I was sitting at a work lunch when my phone rang. My daughter’s school was calling. I thought it was the nurse’s office because that morning she said her stomach had been hurting. On the second ring my mind jumped to a very dark place. I thought her school was under attack. In the moment, that was all I could think of. I froze in my seat and missed answering the call. Moments later when I scrambled to listen to the voicemail I heard that her school had been put on lock-down. There was a code yellow. I don’t know what that means. I do know that I feared for my child’s safety.
There was a questionable person spotted near the school. Everyone was moved inside. The police were called and arrived within minutes to handle the situation. For this, and the teachers and the administration, I am thankful. I know in this heightened state of affairs, everyone put the children’s safety first. That I have no doubt of. As I listened to the principal’s voice on the other end of the phone, she assured me that the situation had been handled, but I couldn’t shake the feeling that neither I, nor my daughter or anyone at the school, should be experiencing this kind of angst at a place they all should feel safe.
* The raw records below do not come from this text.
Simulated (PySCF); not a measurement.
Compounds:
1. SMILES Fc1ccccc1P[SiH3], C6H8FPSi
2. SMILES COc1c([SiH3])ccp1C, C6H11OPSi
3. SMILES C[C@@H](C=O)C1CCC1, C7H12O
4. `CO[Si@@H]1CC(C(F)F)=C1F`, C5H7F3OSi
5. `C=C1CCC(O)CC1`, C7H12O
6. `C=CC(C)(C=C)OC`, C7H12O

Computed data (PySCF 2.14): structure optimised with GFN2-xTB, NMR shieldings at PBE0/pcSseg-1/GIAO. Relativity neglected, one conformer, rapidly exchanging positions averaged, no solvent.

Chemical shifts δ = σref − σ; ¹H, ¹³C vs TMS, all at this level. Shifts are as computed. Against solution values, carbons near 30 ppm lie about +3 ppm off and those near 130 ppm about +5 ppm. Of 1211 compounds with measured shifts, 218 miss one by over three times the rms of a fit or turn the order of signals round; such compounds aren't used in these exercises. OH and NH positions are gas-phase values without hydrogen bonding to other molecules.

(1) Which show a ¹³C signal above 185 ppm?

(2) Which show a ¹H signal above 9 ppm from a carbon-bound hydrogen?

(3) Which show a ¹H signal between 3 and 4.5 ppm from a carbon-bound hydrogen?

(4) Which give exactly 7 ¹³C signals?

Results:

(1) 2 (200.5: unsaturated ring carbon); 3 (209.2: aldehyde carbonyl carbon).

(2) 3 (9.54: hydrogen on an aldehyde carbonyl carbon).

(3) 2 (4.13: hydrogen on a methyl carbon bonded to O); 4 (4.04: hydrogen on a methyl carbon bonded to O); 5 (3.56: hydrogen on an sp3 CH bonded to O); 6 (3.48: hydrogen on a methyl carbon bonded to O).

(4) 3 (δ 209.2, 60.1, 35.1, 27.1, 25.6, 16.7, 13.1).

As the mom of a kindergartner I was annoyed with myself that I hadn’t taken the time to learn what all the color codes mean. However, it opened my eyes that I, too, had taken this place of learning for granted. Just like so many other people, I had the mindset that something bad could never happen at my daughter’s school. Not knowing where else to turn, I googled and found out that a “code yellow” is a situation in which students need to stay in their rooms with their teachers. Normal classroom activity continues. Often a code yellow is an incident that happens in the school office area. Students and staff remain in a code yellow until an “all clear” or additional instructions are given.”
The next day I asked another mom at work who has high school aged kids if this had happened to children before. Her response was, “Yeah, they happen about once a month.” I thought, “What?? Why?? Seriously??” I had so many unanswered questions, and still do.
I’m left wondering why this happens so often. I know this world isn’t perfect, but I can’t understand how people become numb to the fact that this instance is something minor compared to a much larger and more devastating issue in our country that directly effects those who are most precious in our world. I think about the impact it has on our students and their ability to learn. I think about older students who are more aware of the world around them. It hurts to think about how they feel seeing so much violence committed in schools across our country, and then being sent there daily in hopes of getting an education.
The code yellow that happened at my child’s school was minimal, but it was an eye opener that hit too close to home. Now, I’m looking for ways to take action to ensure my child, and yours, stay safe at school. I’m looking to be a part of the solution. As a mom, please share what you do personally, as part of an organization or within your child’s school, to help your child feel and be safe at a place that for many serves as a second home.